Tuesday, January 13, 2009

Was Raju threatened for telling the truth?

The story Ramalinga Raju of Satyam Computers has narrated in his letter has too many loose ends and is too incredible to believe. Is his narrative a cover-up? Who is he shielding?

Most of us are too shocked to react in any coherent manner. But, the story given by Ramalinga Raju in his letter to the board of directors of Satyam Computers is absolutely impossible for just he and his brother to carry out. There are far too many loose ends.

As of 30 September 2008, Satyam's stated cash and bank balances were Rs5,361 crore. Of this, Raju's letter says only Rs321 crore is real and Rs5,040 crore is fictitious. Almost the entire amount was reported to be held in deposits with banks. This amount was steadily built up over the last many years. One of the first items auditors check is asset confirmations, and for bank deposits they have to be original certificates from the banks. Given the large amounts involved, it is likely that the entire amount would have been split among many banks. That means the auditors were given forged balance confirmations from multiple banks all these years. There is no way the chairman or managing director of Satyam was directly giving these confirmations to the auditors. At least a few in the finance department of the company clearly knew about this all along.

Raju says in his letter that Rs376 crore of accrued interest is 'non-existent'. This amount was accrued over the last many quarters. For those not familiar with accounting jargon, a company 'accrues' an income when it is due but has not yet been realised in cash. If all the money was parked in bank deposits, which normally pay interest periodically, this means the bank defaulted in interest payments. And Satyam's auditors believed that story!

Satyam had reported Rs2,854 crore as unsecured debtors and Raju's letter says only Rs490 crore is real. Again, for such a large amount, the company would have shown many debtors and confirmations would have been submitted to the auditors for each one of them. Any auditor would go through the ledger account of at least some of the unsecured debtors to see if there are transactions happening. It is difficult to fudge a large number of accounts for a long time as each transaction must have a corresponding entry in the bank account. If the ledger accounts and bank statements were actually fudged, many more people must be involved, including some bankers.

There is only another way this can happen and that is the auditor didn't bother to check anything. That is hard to believe. The statutory audit team for a company the size of Satyam will have at least a dozen or more members, besides the audit firm partner who signs the audit report, and every year the team will change even if the partner remains the same. Assuming that this has been going on for many years, this implies that at least 50 trained employees of the audit firm were duped into believing this fiction. That is beyond incredible.
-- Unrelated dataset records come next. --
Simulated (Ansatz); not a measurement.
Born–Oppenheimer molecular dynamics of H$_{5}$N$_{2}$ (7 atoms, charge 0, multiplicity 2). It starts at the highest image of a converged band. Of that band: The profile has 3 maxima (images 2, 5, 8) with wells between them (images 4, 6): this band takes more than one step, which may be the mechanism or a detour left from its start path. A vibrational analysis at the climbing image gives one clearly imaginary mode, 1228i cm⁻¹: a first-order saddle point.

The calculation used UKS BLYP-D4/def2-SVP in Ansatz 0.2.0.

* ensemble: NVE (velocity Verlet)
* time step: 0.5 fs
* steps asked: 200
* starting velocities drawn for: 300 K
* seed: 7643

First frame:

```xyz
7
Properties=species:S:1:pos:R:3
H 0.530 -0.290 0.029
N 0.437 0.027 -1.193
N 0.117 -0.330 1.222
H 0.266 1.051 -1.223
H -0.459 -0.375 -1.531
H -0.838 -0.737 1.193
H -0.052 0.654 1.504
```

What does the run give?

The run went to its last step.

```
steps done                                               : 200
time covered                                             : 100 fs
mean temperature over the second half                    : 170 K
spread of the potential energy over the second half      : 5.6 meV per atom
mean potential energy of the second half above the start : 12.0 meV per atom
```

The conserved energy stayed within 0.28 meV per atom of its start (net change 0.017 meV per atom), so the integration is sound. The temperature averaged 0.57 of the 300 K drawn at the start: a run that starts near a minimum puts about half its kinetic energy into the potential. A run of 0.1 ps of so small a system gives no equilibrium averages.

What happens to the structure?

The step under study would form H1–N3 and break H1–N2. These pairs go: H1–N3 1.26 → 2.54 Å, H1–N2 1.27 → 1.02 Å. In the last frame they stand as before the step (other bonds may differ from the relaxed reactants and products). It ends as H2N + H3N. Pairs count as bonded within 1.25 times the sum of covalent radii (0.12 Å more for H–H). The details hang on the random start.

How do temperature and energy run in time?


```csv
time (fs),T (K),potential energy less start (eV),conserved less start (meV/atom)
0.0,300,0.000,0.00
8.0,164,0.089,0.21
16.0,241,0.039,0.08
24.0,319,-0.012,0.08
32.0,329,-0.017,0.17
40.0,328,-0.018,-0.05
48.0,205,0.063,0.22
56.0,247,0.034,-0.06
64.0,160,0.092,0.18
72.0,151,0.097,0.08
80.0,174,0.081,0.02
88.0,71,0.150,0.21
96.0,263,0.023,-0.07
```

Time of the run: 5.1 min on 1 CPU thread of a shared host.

Satyam had a full-fledged internal audit team, presumably including many accounting professionals. This team must have been going through the books in much more detail than the statutory auditors and submitting regular reports to the audit committee of Satyam's board of directors. The audit committee had only external, so called independent directors and Raju or his brother Ramu were not members. How come not even one of these capable professionals, either in the internal audit team or in the audit committee, didn't detect anything amiss for many years? 

These days every business manager analyses threadbare the profitability of each project or contract he or she manages. If Satyam's margins were so low or non-existent, unlike those of its competitors, it would have been apparent in the profitability analysis done by individual profit centres or managers. If it was so low, it would have come up at least in some of the project profitability sheets. If that is the case, why didn't any of the senior managers suspect the healthy margins reported by Satyam, quarter after quarter?
As mentioned earlier, almost the entire cash surplus of over Rs5,000 crore was parked in low-yielding bank deposits. No investments in the stock market or mutual funds or bonds. These days, even companies with Rs100 crore of surplus cash will set up treasury departments to manage the money and seek better returns. Why didn't any director, manager or auditor question this practice?

Raju says he brought in Rs1,230 crore as cash over the last 2 years to 'keep the operations going'. If true, this clearly means the company was facing a severe cash shortage over this period when it was reporting healthy profits. Surprising that none in Satyam's finance department took notice! There is also the small matter of how Raju brought in such a large amount of money, without even a single soul other than his brother knowing it.


This story is too incredible to believe. There are two possibilities:
1.     This is a much bigger fraud, involving a large number of people.
2.     The profits were not fictitious and the cash was real, at least until a few months back. Somehow the cash disappeared or was lost and this incredible story is a cover up.

Who is he shielding? If local politicians are threatening him, why is he kept in CID custody for this long? Why can't the AP Police allow him to speak to media?